Culture v. Kulture: "Big Daddy"'s Kids at the Petersen

Suzanne Williams, Scallops and Stripes Confined With an Oval of Flames, 1975

The Petersen Automotive Museum's "Auto-Didactic: The Juxtapoz School" surveys a group of artists in the circle of L.A. car customizers Ed "Big Daddy" Roth (1932-2001) and Von Dutch (1929-1992). Nearly all are associated with Juxtapoz magazine, founded in 1994, and have ambiguous reputations in the larger art world. This is the art that Robert Williams described as "low-brow" or "feral." It's got an enthusiastic audience, like Dale Chihuly or Thomas Kinkaide do, plus a ton of critics who consider it extremely bad.
Small detail of Robert Williams' Rapacious Wheel, 2013
Unlike Chihuly or Kinkaide, this art is weird enough to be interesting, and sometimes good. There's now a long history of attempts to rehabilitate this sort of art by showing it in museums, and not necessarily car museums. Robert Williams, after all, was in MOCA's "Helter-Skelter "(1992), alongside Mike Kelley (another "low-brow" artist, in a way). The Laguna Art Museum surveyed Williams and Kustom Kulture in 1993 and 2008 shows. There is now a whole school of Williams, combining Old Master techniques with surreal sex and gore. But the best of this group may be Suzanne Williams (Robert's wife). Her abstractions draw on West Coast hard-edge and Judy Chicago as well as auto pinstriping. Someone really ought to give her a one-artist show.
Mr. Cartoon, This is a robbery. Don't make it a murder, 2013
"Auto-Didactic" casts a wide net, some 50 artists ranging from early Mad magazine cartoonist Basil Wolverton(!) to Rick Griffin, Robert Crumb, Ron English, and Shepard Fairey. Most are represented with a single work or two, automobile-related even when that's not necessarily typical of the artist. There's a car hood by Mr. Cartoon, and a 1959 Cadillac El Dorado customized by Kenny Scharf.
Kenny Scharf, hood of New Improved Ultima Suprema Deluxa, 2012
Cockpit of Ed Newton and Ed "Big Daddy" Roth's Orbitron, 1964 concept car
Sandow Birk, The Surrender of OJ Simpson (large detail), 1994
Sandow Birk gets more critical respect than most of the artists here. The Surrender of OJ Simpson (1994) is an L.A. history painting centering on a white Ford Bronco.
Shag, Melrose, 2006
"Auto-Didactic" is occasion to reflect on the permeable boundaries of seriousness. I would be slightly mortified if a friend bought a Shag painting. But plenty of friends have framed animation cels, and that's great. Why the double standard? I suppose animation wears its low-brow credentials on its sleeve and doesn't pretend to be something it's not. Shag's paintings, being paintings, trigger invidious comparisons to more high-brow art. But actually artists such as Shag disclose their low-brow credentials upfront and proudly. (The winged eyeball is the Von Dutch logo, and the three-eyed gent in the orange truck is Von Dutch himself. The orange truck is in the show.)
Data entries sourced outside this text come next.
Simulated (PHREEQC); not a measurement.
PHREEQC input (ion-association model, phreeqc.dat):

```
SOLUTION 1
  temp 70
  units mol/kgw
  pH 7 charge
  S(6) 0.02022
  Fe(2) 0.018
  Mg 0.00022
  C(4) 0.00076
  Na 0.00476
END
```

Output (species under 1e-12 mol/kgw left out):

What could be more dreadful than a "Big Daddy" Roth goof on Mondrian (except that I like the Rat Fink character, and it's cool how the flies buzz in de Stijl right angles…)
Ed "Big Daddy" Roth and Jean Jacques Bastarache, Composition with Rat Fink Green, Red, Blue, and Yellow, No. 2 (Tribute to Piet Mondrian), 1995
UPDATE: News to me, but not to many others, is that Von Dutch was a Nazi. See Christopher Knight's L.A. Times piece "Why is the Petersen Museum ignoring Von Dutch's racist past?" Von Dutch's racism was addressed in 2004 articles in the OC Weekly and Los Angeles Magazine.